Sheila Connors is breaking one of the last barriers to sexual equality, whistling down taxis and muscling suitcases at the elegant Plaza Hotel.
The 31-year-old aspiring actress and former police officer was hired for the busy holiday season, unaware she was blazing a trail as the first female doorman in the hotel’s 107-year-old history.
“I had no idea until once I went down to wardrobe to get fitted for a uniform,” Connors said. “Patsy, our wardrobe woman, told me they’d never had anything but men.”
Connors, who stands 5-foot-6 but looks taller in the black greatcoat and cap, had already proved her toughness in seven years working as a police officer in the Buffalo suburb of West Seneca. At the same time, she earned a degree in theater from Niagara University.
After graduating last May, she came to New York to try acting. Last month, she applied for the temporary job at the Plaza to make some money while she auditions.
Doormen at hotels, offices and apartment buildings are a familiar part of New York City life, but women doormen are rare.
Joseph Mancini, a spokesman for the local Service Employees International Union, which represents doormen, speculated that “there are security aspects to being a doorman, and men are traditionally thought of as more able in this field because of brawn.”
As Connors worked, it was clear that hauling big suitcases for male guests is a concept some of them will have to get used to.
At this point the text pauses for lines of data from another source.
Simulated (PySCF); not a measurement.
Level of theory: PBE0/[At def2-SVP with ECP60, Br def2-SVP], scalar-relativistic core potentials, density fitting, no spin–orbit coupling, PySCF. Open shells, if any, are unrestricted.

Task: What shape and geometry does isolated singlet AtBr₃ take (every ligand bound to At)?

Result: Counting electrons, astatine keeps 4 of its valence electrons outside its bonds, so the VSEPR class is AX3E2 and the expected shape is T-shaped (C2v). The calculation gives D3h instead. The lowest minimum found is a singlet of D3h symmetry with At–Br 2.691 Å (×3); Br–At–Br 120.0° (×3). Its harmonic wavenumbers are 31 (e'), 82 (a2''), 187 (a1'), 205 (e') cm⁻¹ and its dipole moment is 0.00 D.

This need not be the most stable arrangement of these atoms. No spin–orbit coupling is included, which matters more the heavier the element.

“Some of them say, ‘Here, let me help you - that is heavy,”’ she said.
Connors’ pioneering work begs a delicate question of gender etiquette: Is it really proper for a woman to carry a man’s bags?
“Absolutely,” said etiquette maven Letitia Baldridge. “Those gender problems were dealt with 15 years ago.”
Still, Connors professes to be more concerned with opening doors than with breaking glass ceilings.
“I think I’m a feminist,” she said, “but I don’t want to be a man. I enjoy being the first woman. I enjoy the opportunity to do what men do.”